How far can your country travel on year of plastic bags?

OK, I know its a bit daft, but here goes:

a) How long (on average) is a plastic bag?
b) How many plastic bags does an ‘average’ person in your country use in a year?
c) Approximately how many people from your country go shopping / use plastic bags?
d) If you stretch out all of the plastic bags used by people in your country over the period of a year (end to end), how far will you get?

For the UK, I would guess:

a) = 0.4m (possibly 0.3)
b) = 5x52 = 250 bags/person/year (probably more)
c) = 20,000,000 shoppers (probably more)
d) = 250 x 0.4 x 20,000,000 = 2,000,000,000m = 2 million km.

(Assuming my maths is about right) 2 million km worth of plastic bags will get you:

  1. 50 times around the worlds equator
  2. 2 return trips to the moon + a one-way ticket

hmm… how far does a plastic bag stretch

That’s a little much, wouldn’t you say? I would think that when my dad goes shopping on the weekend, he might bring stuff home in 4 or 5 shopping bags. And there’s four of us at home currently.
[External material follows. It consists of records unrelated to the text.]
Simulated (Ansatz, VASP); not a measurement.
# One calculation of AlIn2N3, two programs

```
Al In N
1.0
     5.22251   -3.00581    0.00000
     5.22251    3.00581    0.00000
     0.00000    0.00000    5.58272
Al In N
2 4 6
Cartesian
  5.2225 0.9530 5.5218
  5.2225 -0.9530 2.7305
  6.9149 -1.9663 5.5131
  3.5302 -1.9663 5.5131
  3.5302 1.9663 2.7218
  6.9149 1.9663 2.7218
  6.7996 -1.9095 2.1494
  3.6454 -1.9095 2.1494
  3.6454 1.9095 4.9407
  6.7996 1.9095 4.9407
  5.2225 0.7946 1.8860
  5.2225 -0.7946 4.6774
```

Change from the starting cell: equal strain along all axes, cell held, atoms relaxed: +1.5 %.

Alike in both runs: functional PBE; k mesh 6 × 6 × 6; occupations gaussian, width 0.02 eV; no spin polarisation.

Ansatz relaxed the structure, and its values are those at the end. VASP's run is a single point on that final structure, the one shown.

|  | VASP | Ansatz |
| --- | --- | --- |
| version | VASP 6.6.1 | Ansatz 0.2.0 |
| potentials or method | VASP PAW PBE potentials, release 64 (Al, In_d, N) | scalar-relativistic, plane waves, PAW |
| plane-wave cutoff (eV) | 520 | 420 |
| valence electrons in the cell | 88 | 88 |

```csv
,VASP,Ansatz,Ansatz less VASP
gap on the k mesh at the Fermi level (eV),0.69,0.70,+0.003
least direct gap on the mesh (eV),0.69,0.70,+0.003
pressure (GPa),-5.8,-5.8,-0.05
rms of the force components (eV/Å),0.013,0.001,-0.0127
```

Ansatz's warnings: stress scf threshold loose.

That’s a good point mazer. I took this into account in the next question

c) How many people go shopping in your country

  • the 20,000,000 figure I came up with = about one third of the total uk population. There’s also seasonal adjustments to be made for times when people do more shopping

On another note, does anyone know how far a ball point pen would draw for in a straight line?

I don’t know any of these questions and I don’t even care…

md01

lol

well? what’s the answer? this is important stuff

On another note, does anyone know how far a ball point pen would draw for in a straight line?

It would draw until it ran out of ink. Another mystery solved.

Thanks for that hilarious answer.

Well, I can’t find the real answer, but I did find this pen related trivia.

If you hold a ball point pen in the air, and assume the ball is a scale model of the earth, then hold a ping pong ball 15 feet away, that would represent the sun.
Were you to represent the next nearest star to us (Proxima Centauri) with another ping pong ball, you would have to position it approx. 2300km away from the one you used for the sun.

and the answer is approximately 9km

…and since I found out the answer robdollar, maybe you can let us know how many sandwiches an astronaut would need to take on the journey to proxima centauri.

and the answer is approximately 9km

How do we know that is the real answer? Could you provide a link to where you found this out, or a calculation that shows this to be true?

bottom of page

…now what about those sandwiches?

Gabio,

Why thank you … but erhm… what’s that coming outta yer nose?

md01

Depends how fast you were travelling I suppose, Proxima centauri is 4.2 light years away from us, so someone travelling at the speed of light would technically require about 3066 weetabixes (with about 900litres of milk) 1533 Cheese and Pickle sandwiches and 1533 tv dinners.

In currently-available speed terms, a space shuttle travels at about 5 miles a second (approx 18,000mph). The distance to Proxima in miles is about 929,558,205,000 miles, and it would take about 142 thousand years to get there. Thats a lot of sandwiches and a lot of babies aswell.

in my calculations i got:
1 year is ~365.242199 days
Proxima centauri is 4.22 lightyears away

~365.242199*4.22=~1541.32208 days it takes for light to travel to Proxima Centauri

Assuming the astronaut traveled at the speed of light, and only ate 5 sandwiches per day, they would need approximately 7706.6104 sandwiches
(1541.32208*5=7706.6104)

I’m a bit hungry now, I might go and eat 61.04% of a sandwich.

Just make sure you keep the other 38.96 % sealed and refrigerated, for later :wink:
midnight snack, anyone?

Found out on google. it’s a know fact: Never laugh when you drink milk!

excellent work robdollar, superx10. Looks like that speed of light could be quite handy for our space shuttle.

no need to worry about the refrigerator superx10. I reckon you could just pop it outside the space shuttle. should keep fresh for a couple of light years or so.